The third significant CSIRO innovation for the eReefs remote sensing work package is the integration of the regional algorithms with the full time series satellite imagery in a high performance computing environment. The objective is to take the research algorithms “out of the lab” and make the production of comprehensive data sets routine. Creation of such a system, where CSIRO can efficiently support experiments that involve reprocessing of the whole archive, as well as daily generation of new data, is a key step towards delivery of a system that the Bureau can deploy in full production.
The data processing workflow consists of several steps:
The flowchart (right) illustrates the original system built in the first stage of eReefs (2012-2013) for processing data from the MODIS sensor. The most recent work has upgraded this system significantly. This includes adding the capability to process data from the VIIRS sensor, and also: recoding the regional algorithms to better take advantage of the high performance computing platform; reducing duplication and improving maintainability of the software codes; improving data and process versioning; and making it easier to support both the Bureau and CSIRO data production from within a common system.
VIIRS versus MODIS
The first VIIRS (Visible and Infrared Imaging Radiometer Suite) sensor was launched on the Suomi/NPP spacecraft in November 2011 and was deployed in an orbit very close to that of Aqua, the satellite carrying MODIS. From an ocean colour perspective, the main difference compared to MODIS is a reduction in the number of spectral bands available for optical water quality assessment from nine to seven (left). Another key difference is that while the VIIRS scanner design is similar to MODIS, redundant pixels caused by overlap at the edge of the swath are deleted from the VIIRS data stream whereas they are retained by MODIS. This means a different approach is needed for the regridding step, which transforms the satellite image onto a map projection. A useful introduction to VIIRS and and a comparison with MODIS can be found on the web in Seaman (2013) and Guenther et al (2011) respectively.
For VIIRS the base processing software chain, which formats the raw data packets, calibrates and geolocates the data, is not yet as mature as for MODIS. This means that it is not yet possible to downlink VIIRS data direct from the Suomi/NPP spacecraft and process it right through to ocean colour products is the same manner as for MODIS. This results in a requirement in the extended processing workflow to bring partially processed VIIRS data in from the US via the Internet. In th flowchart above, this replaces everything up to, and including, the first step on the right hand side, so VIIRS data enters the system just before the “Level-1B to Level-2” processing step. This does not materially affect the timeliness of the eReefs ocean colour products from VIIRS, but it does however mean that a calibration revision applied in the US will necessitate a complete re-download of the archive to date.
New Implementations of Regional Algorithms
In the first phase of eReefs, the research algorithms (ANN an aLMI) were not recoded at all. Both were simply encapsulated within wrapper scripts that set up their inputs and outputs and managed the processing in the context of the workflow. Both algorithms were originally coded in the proprietary IDL language. The licencing requirements of IDL made it prohibitive to properly exploit the parallel processing capability of the National Computational Infrastructure. Consequently it was decided in the phase 2 work program to recode both algorithms in the open source Python language.

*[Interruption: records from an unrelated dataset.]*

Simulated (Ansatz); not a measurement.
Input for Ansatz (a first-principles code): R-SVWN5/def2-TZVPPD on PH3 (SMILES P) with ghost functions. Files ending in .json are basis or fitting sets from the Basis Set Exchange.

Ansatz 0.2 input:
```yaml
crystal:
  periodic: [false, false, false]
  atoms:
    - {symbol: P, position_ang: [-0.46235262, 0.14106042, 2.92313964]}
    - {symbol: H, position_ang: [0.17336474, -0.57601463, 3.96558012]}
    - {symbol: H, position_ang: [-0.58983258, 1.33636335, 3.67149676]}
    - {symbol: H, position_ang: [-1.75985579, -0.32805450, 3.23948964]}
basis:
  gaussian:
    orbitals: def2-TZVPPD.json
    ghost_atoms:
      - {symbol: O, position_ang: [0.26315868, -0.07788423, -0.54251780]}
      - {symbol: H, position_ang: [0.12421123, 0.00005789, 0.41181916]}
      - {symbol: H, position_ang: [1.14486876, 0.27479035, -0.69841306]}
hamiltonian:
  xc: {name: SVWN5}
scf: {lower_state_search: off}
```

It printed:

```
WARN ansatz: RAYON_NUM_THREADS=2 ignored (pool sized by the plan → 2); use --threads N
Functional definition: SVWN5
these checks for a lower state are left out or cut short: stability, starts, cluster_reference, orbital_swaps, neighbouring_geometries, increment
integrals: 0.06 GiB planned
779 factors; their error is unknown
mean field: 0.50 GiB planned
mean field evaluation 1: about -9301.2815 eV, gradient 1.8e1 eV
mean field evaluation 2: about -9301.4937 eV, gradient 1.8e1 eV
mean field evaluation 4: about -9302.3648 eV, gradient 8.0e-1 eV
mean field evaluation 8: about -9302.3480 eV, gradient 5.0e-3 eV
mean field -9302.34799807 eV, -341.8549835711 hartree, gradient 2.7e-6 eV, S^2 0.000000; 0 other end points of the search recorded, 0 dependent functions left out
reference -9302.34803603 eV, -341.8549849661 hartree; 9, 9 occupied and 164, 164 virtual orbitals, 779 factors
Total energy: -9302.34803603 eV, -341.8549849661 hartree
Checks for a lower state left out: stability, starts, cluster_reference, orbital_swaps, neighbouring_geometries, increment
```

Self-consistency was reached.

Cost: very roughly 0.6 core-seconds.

For the ANN, which uses C language routines to implement the neural network, this meant replacing the IDL code that managed the inputs and outputs and bad-data flagging with Python, and using the Cython package to call the C routines directly from Python. For the aLMI code over 3000 lines of IDL were translated to Python. In fact there was substantial redesign and refactoring involved as the aLMI codes had grown throughout the preceeding decade of research to meet a variety of experimental needs. To manage the large range of options for controlling the aLMI, a generic configuration file format was developed, and templates provided for for the standard use-cases of routine MODIS and VIIRS processing. The configuration file for each run is written to the output data file as a record of the specific choices made by the user for that run.
A secondary advantage of recoding both algorithms in Python, was the opportunity to simplify the impact of data file format changes on the algorithm implementations. The NASA SeaDAS package historically produced a variant of the Hierarchical Data Format (HDF) by default. Recently it has begun to support the network Common Data Form (netCDF) with the intention to make that the default supported format in the future. The original ANN and aLMI implementations only worked with the HDF format. In the course of the recoding of the algorithms to Python, all data file input and output was confined to a single Python module which could handle both formats, but presented a generic interface to the algorithms themselves. As a result, the new algorithms work with both formats, and should additional formats be required in future, only the one module will need changing, not the whole of the codes.
Better Data and Process Versioning
The transfer of the eReefs processing workflow has made it routine to process long time series of satellite data. As this processing become more frequent, it became apparent that substantially better recording of the processing choices was required in order to be able to distinguish different versions of the time series. The approach adopted was to carry a list of metadata in a structured text format (JSON) along with each data file in the workflow. Each module or processing step could easily update this file relevant to that step, and then at the very end, when data were finalised or exported, the metadata can easily be embedded in the data file as a metadata attribute. This approach is highly extensible, and means that the metadata management system is simplified because it doesn’t need to work with HDF or netCDF format data files. The metadata is explicitly tied to individual data files, not whole time series, so operational changes part way through a time series are captured naturally, and the metadata files can also be used to easily and quickly search for particular features, including time and location of individual scenes.
Improving Transfer To and Code Sharing with the Bureau
The last major change to the workflow codes undertaken in the phase 2 work was to improve the alignment of the codes used by CSIRO and the Bureau. For CSIRO the focus has been on long time series processed at the NCI. The approach has generally been to take the entire time series through a single processing step at time, allowing it to be checked and validated, and for the output of each stage to be used as a starting point for one or more versions of subsequent steps. In contrast the typical mode of operation for the Bureau, which has a focus on near real time data production, is to take a single scene and carry it right through each processing step as one computing task. These differences led in phase 1 to substantially different deployments of the workflows between the two partners.
In close consultation with Bureau staff, CSIRO has reorganised its workflow software to be able to operated naturally in both modes. This involved improving modularisation of each processing step, and providing a mechanism to run only a subset of steps, or the whole processing suite from within the same framework. Testing by CSIRO at the NCI indicates that this innovation will be a success, leading to a reduction in duplication and improvements to code maintenance, once the system is deployed by the Bureau in the first half of 2016.